Sri Lanka army makes another offer to deserters

[TamilNet, Friday, 01 April 2005, 11:11 GMT]
Sri Lanka army Friday made a fresh offer to de-list thousands of soldiers who deserted from service. SLA says that more than fifty five thousand deserters are still at large. This is the fifth offer by the Sri Lanka army to de-list deserters.

"On our earlier offers, about ten thousand deserters in the districts of Colombo, Anuradhapura, Kurunagala, Gampaha and Kalutara came forward to get themselves de-listed from the army", an SLA officer in Colombo said.

Government of Sri Lanka is increasingly concerned over the persistent involvement of army deserters in crime and unmitigated gangsterism in Sinhala areas.

The de-listing process will start from 15 April and will go on until 7 May.

"Army deserters cannot find jobs legally. They have no civil status as long as they are considered as absconding from duty. Naturally, given their sheer number, they take to crime or get themselves hired out as assasins and body guards for gangster lords. We are unable to control the growth and activities of well armed criminal gangs in this country because there is a vast pool of army deserters from which criminal dons are able to recruit freely", a retired senior Police officer in Colombo commented, asked about the fifth SLA offer to de-list the men (and a some women) who desterted their ranks.

SLA said that names of those deserters considered eligible for de-listing would be available at all Divisional Secretaries' offices.

"It would be easier to control crime when most deserters are accounted for. Also they would be able to find jobs and lead normals lives rather than be fugitives running from the law and finding shelter in the criminal underworld", a Sri Lanka military officer said, explaining the idea behind the de-listing offer.

Thousand of Sri Lanka army soldiers deserted their positions with their personal weapons during and after the war with the Liberation Tigers.

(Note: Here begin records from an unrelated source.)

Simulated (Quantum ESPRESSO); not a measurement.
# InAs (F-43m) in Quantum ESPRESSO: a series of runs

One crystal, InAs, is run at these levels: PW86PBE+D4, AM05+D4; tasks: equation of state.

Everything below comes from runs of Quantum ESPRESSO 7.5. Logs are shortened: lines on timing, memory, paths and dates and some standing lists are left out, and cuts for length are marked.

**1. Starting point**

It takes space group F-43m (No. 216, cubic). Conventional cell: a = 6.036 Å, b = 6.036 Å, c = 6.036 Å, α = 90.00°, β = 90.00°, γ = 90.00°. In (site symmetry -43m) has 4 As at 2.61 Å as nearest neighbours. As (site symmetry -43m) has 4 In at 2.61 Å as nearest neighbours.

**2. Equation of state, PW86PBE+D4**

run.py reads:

Police say these weapons have found their way into the hands of criminal gangs in the Sinhala majority districts of the island. Soldiers who deserted with their weapons will have to be investigated, according to Sri Lanka army and Police sources.

Strapped for manpower due to chronic desertion, Sri Lanka army went on a concerted recruitment drive after Colombo started peace talks with the Liberation Tigers and boosted its strength dramatically from 95,000 to approximately 118,000 soldiers.